I was visualizing how our garden would look if we cut the carabao grass to a more uniform length and hubby says, “let’s try”. We have planted it three weeks ago, and it is beginning to grow new shoots, which will eventually be my patch of green. So garden we did the whole afternoon and it turned out so rewarding. I just love the sound of flowing water from our small garden pond and our three Pangasius fish are a show-off. Three days ago, we changed the water and noticed that they had small cuts in their bodies and the pinkish hue that I thought was the actual color of their fins are exposed flesh perhaps brought about by their constant bumping into the concrete wall. And I was thinking, why is it that when you buy fish in the market, you actually don’t bother to know how they were caught, how they were propagated and eventually harvested to finally land on your dining table. This time though, I have that protective feeling towards them much as I would protect our two dogs which are constant shadows, always following us around and trying to be noticed and touched. How can one get attached to a fish? I do enjoy watching them swim, the way their graceful bodies freely float with just their nostrils showing signs that they are alive. A friend once told me, while we were both admiring the goldfish in their aquarium, “remember, they represent the continuity of life”. Yes, they sure remind us that life is a continuous process. It is a process of becoming.

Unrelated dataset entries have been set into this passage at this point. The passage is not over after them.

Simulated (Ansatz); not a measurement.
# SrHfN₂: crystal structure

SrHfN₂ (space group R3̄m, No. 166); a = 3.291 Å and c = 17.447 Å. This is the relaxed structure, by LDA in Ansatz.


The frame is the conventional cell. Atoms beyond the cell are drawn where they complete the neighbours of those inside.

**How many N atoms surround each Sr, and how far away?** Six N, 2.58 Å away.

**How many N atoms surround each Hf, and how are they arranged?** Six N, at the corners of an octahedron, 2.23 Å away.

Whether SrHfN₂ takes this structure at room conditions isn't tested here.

Life is full of beauty if only we open our eyes and admire what is in front of us . How could you not be touched by a sunrise or a golden sunset? How can you not laugh with an innocent child without a thought of the daily cares and worries of this world? How can you not admire those beautiful wild flowers growing on the wayside? How could you not be happy when you hear a voice from the other line asking how you are? Sometimes, we are simply blinded by worldly things that we forget the simple joys of a handshake, a smile from a stranger, a hello from a friend, a pat on the shoulder, a warm embrace and a hug. Sometimes, we take all of these for granted. We are still lucky, we have the power to see and admire, we have the power to touch and feel. I don’t know why but lately, I get a little weepy just listening to a nice old song on the radio, I get a little weepy listening to a priest delivering a good homily and I do cry when I am alone, not for anything else but because I am overwhelmed with such emotions that crying is the only natural thing to do.
I was having a chat this morning with a friend and a former office mate. Neil is now based in the US and we haven’t seen each other for more than a decade. I let him read some of my musings , then he said, “why don’t you have them published and I’ll be the first one to buy.” Oh, oh, what a nice way to say, you believe in me. Thank you Neil. Someday, maybe, I’ll find the courage to write something that would touch someone’s soul, then I’ll die happy because that would be a dream fulfilled for me.